Illuminating Data and Visualizations:
The Illuminating 2016 project has been collecting Facebook and Twitter messages from the official campaign accounts of all of the major party presidential primary candidates.
We collected both candidate-generated messages and public commentary through Facebook and Twitter’s Application Programming Interface (API). We are still collecting and analyzing the messages in real time. The Illuminating 2016 website refreshes once an hour with the latest data that we’ve collected.
For the past year, we have been creating a system that automatically classifies each message into a category based on what the message is trying to do. For candidate-generated messages, the categories include the following types: urging people to act, changing their opinions through persuasion, informing them about some activity or event, honoring or mourning people or holidays, or on Twitter having a conversation with members of the public.

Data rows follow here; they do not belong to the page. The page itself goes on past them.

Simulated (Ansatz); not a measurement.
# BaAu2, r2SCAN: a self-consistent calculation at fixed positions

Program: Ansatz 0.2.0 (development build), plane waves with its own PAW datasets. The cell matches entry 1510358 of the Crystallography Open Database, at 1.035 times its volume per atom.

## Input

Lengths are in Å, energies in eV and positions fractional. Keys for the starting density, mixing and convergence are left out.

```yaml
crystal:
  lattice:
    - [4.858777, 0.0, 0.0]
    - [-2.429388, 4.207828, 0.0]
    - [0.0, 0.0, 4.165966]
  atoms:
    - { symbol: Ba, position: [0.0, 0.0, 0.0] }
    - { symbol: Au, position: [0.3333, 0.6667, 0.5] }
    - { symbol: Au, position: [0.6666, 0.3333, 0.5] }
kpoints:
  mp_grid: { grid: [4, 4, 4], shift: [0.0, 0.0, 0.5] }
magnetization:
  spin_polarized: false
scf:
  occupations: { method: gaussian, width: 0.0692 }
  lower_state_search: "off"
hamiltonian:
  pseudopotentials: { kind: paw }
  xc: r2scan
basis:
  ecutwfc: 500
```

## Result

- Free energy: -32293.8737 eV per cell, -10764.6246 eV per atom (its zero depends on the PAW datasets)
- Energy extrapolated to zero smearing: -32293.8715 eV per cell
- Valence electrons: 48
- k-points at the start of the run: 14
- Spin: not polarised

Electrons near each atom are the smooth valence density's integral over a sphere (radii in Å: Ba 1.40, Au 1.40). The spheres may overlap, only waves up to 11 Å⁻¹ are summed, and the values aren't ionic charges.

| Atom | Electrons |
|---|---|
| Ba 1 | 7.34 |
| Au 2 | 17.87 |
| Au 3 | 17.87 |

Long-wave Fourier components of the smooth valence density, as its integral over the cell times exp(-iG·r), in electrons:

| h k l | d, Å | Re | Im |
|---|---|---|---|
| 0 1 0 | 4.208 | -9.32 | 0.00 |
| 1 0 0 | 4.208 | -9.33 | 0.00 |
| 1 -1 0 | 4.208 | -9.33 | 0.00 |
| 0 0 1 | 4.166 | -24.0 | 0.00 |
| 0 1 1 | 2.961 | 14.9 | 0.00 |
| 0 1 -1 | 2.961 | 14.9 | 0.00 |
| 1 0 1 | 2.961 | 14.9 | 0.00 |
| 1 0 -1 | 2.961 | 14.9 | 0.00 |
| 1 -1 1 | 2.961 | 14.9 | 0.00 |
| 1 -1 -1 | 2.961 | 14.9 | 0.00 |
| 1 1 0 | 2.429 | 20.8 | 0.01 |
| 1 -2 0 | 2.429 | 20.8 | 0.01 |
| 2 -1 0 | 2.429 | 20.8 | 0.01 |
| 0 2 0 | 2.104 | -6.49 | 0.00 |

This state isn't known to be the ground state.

For public-generated messages, we currently identify messages that are focused on a presidential candidate or surrogate, a political party, or another prominent politician. For the type of message we focused on, we first identify whether it criticizes or shows support to the primary subjects on issues or image, then we identify the target of attacking and supporting in the message. The targets of messages are not featured on the site currently. Although we are collecting public commentary on Facebook and Twitter, the Illuminating 2016 project currently only provides analysis of the public’s comments on political campaign Facebook walls.
Each message is categorized based on particular features of the message that we have identified using Machine Learning methods. Machine Learning is a computational process for classifying unstructured data, like Facebook messages. The process for developing the algorithm requires that humans first develop the categories and then place a sample of messages into the categories. This categorized data is then fed through computer software that look for patterns and features in the messages that are in the same category.
The candidate-generated data currently presented on Illuminating 2016 is accurately categorized approximately 75% of the time. For some categories, the accuracy is up to 80%, such as call-to-action and the persuasive message (advocacy, attack). For call-to-action sub-categories, digital engagement, media and debate appearances, giving money, and vote, the accuracy is about 80%. For image, issue, and endorsement, the accuracy is 76%. For the informative and conversational categories, the accuracy is 70%. For the ceremonial category, the accuracy is lower, at around 40%. The reason for the lower score for this category is that there are far fewer of these messages and they often express a wider range of features making them harder to classify.
For public commentary on Facebook, for the category of politicians, the accuracy is up to 86%. For attacking messages, the accuracy is 74%. For support messages, the accuracy is 70%.
Note that some messages may contain multiple categories. For example, it is possible for messages to be both strategic messages and call-to-action. Currently, they are classified into one of those two categories based on the strength of the features that distinguish the categories. In the future, we hope to enable messages to receive multiple categories.
We are constantly working to improve the accuracy of the algorithms, by using additional techniques available to computational social scientists. As we improve the algorithms, all the data are re-classified to give users of this site the most accurate view of the campaign as possible.
We present the data using interactive visualizations that allow website visitors to explore the data in ways that interest them. Visitors can filter the data based on platform (Twitter or Facebook), candidate’s, time frame and our different message categories. The graphs update automatically each time a visitor changes the filter settings. For example, a visitor might un-check all candidates except for Donald Trump, then ensure that both "Image" and "Issue", under "Attack" are checked. The main plot now shows a comparison of the types of political attack messages Trump has used over the last month. The bar plots lower on the page also update and show the numbers of these kinds of messages with the change Trumps Twitter Followers and Facebook page likes. If the visitor now includes Clinton, by checking the box next to her name, they can instantly compare the differences in attack message strategies of the two candidates.
If the visitor click on the names of the candidates on the main page, they can see a candidate summary, which allows them to check public responses to candidate-generated messages, including the number of re-tweets, shares, and likes. For Facebook, the visitor can also check categories of public commentary, e.g. numbers of messages referring to politicians, surrogates, and parties, number of messages attacking or supporting the primary subject in message.